Sunday, 1 November 2009

Strange Days Indeed

Got up, pulled-up, inhaled some white powder and photographed my nose. Yesterday, I had an out-of-focused nose (see: “On Powdering Your Nose”, 31/10/09). So this morning I straightened things out – I need to be focused.
Then I went out. But I didn’t even make it to the end of the road: Look at this.

Last night was Halloween.

It’s Sunday, so I fall onto my daybed with the papers. I look at this.

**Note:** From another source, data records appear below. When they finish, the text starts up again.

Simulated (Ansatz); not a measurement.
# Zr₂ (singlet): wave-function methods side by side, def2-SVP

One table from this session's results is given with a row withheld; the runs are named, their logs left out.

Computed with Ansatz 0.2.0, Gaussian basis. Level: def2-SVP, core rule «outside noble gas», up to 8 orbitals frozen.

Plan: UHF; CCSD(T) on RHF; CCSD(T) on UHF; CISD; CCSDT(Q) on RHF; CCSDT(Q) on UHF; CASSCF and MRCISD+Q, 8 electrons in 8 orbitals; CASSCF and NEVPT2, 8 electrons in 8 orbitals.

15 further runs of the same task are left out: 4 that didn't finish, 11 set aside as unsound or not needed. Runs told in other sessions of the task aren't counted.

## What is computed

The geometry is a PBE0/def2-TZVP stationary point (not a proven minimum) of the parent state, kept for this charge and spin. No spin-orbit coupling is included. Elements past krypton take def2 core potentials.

I’m going to bed early; Harry Houdini’s got me gripped (Brandon R, “The Life And Many Deaths Of Harry Houdini, Secker & Warburg, London, 1993). Houdini was a man of many obsessions. He specialised in death-defying escapes (for which his name became a byword); but what was Houdini really trying to escape from?

As for myself, I’ve spent the whole day trapped in yesterday’s blog – caught in its web. When I close my eyes I see my powdered nasal hair tangled up in the hedge. I'm even thinking of going back out and rearranging the Halloween decorations in my neighbour's hedge; in such a way that they mimic the peaks and troughs of the graph on the Business pages. AND ON THE SAME PAGE THERE'S A BUSINESSMAN PULLING - DOING PULL-UPS IN THE PAPER!

It’s been a funny Halloween and it’s getting even stranger. Houdini waged a long campaign against fake mediums (he fell out badly with his one-time-friend Arthur Conan-Doyle, a staunch believer in spiritualism). Houdini would often attend séances dressed in a “medium-trapping disguise”. I’m looking at a photograph of him wearing it; he looks more like Stanley Spencer, minus the pram. Here’s another image from the Houdini book. It shows ectoplasm emerging from a spiritualist’s nose. But this variety bears a remarkable resemblance to knitting wool (Vivian Stanshall of the Bonzo’s was a dedicated knitter – he’d been keenly ‘casting off’ since boyhood.

No, I’m going to read some Duchamp instead. Oh no! All that dust breading on “The Large Glass” (dust preserved in Man Ray's photograph, 1921). And the First Papers of Surrealism exhibition, which opened on October 14, 1942 at the Whitelaw Reid Mansion in midtown Manhattan, was both historic and peculiar. Duchamp had festooned the primary exhibition space (floor to ceiling) with a tangled web of sixteen miles of string!
At the show’s opening children ran around and played catch and some of the painters became annoyed because nobody could get to see the paintings.